Here, from Pitino himself, comes the real story of the ongoing case and the hard truth about how college hoops has been pushed to the brink of disaster by greed, bad actors, and shoe company money.
Rick Pitino has spent a lifetime in basketball. He is the recruiting and coaching maestro behind Final Four appearances with three different teams, and National Championships at two of them. He worked the early days of the legendary Five-Star camp and scouted players without the influence of agents, runners, or shoe companies. And he has run today’s recruiting gauntlet of sports apparel marketing, corrupted assistant coaches, unethical youth coaches, and powerful organizations hellbent against him. Rick Pitino has seen it all, dealt with it all, and now tells it all.
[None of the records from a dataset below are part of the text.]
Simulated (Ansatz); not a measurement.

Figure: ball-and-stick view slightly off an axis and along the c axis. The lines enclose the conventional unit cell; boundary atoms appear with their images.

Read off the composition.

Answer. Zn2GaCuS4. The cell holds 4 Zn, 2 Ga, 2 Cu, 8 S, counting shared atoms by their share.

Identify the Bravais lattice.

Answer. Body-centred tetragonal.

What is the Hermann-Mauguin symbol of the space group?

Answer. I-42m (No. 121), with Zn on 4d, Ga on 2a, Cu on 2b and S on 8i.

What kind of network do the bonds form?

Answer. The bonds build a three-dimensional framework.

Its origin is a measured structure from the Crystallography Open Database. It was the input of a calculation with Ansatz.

Pitino is the story of an epic coaching career and the evolution of NCAA basketball to the multi-billion-dollar enterprise it is today. It is also a master’s course on the arts of coaching and recruiting. And in the telling, the one and only Rick Pitino lays all his cards on the table in addressing scandals of his past and the current headline-grabbing investigation that led a packed Board of Directors at Louisville to derail his career.
PUBLISHERS WEEKLY
Pitino, the former head basketball coach for the University of Louisville, reflects on his coaching career up to his being fired in 2017 amid accusations of illegal recruiting in this candid, fast-paced memoir. He hits the highlights of his jobs at Syracuse University, Boston University, the New York Knicks, the Boston Celtics, and finally Louisville in 2001. Tension builds when Pitino discusses the end of his Louisville career. In 2016, a scandal developed when one of his coaches, Andre McGee, paid for strippers and prostitutes to entertain the teammates and other recruits. In May 2017, the NCAA stripped Louisville of its 2013 NCAA men's basketball championship title; just a few months later, Pitino was fired from Louisville. Pitino offers a clear account of how the investigation unraveled, though the narrative is dotted with flashes of anger and frustration ("The DOJ did not give a damn about protecting my identity" throughout the investigation, he writes). Toward the end, Pitino writes, "Why would someone who has coached in seven Final Fours suddenly have to cheat?"; from there he lays out a convincing case for his innocence. Pitino's memoir is strongly argued and insightful.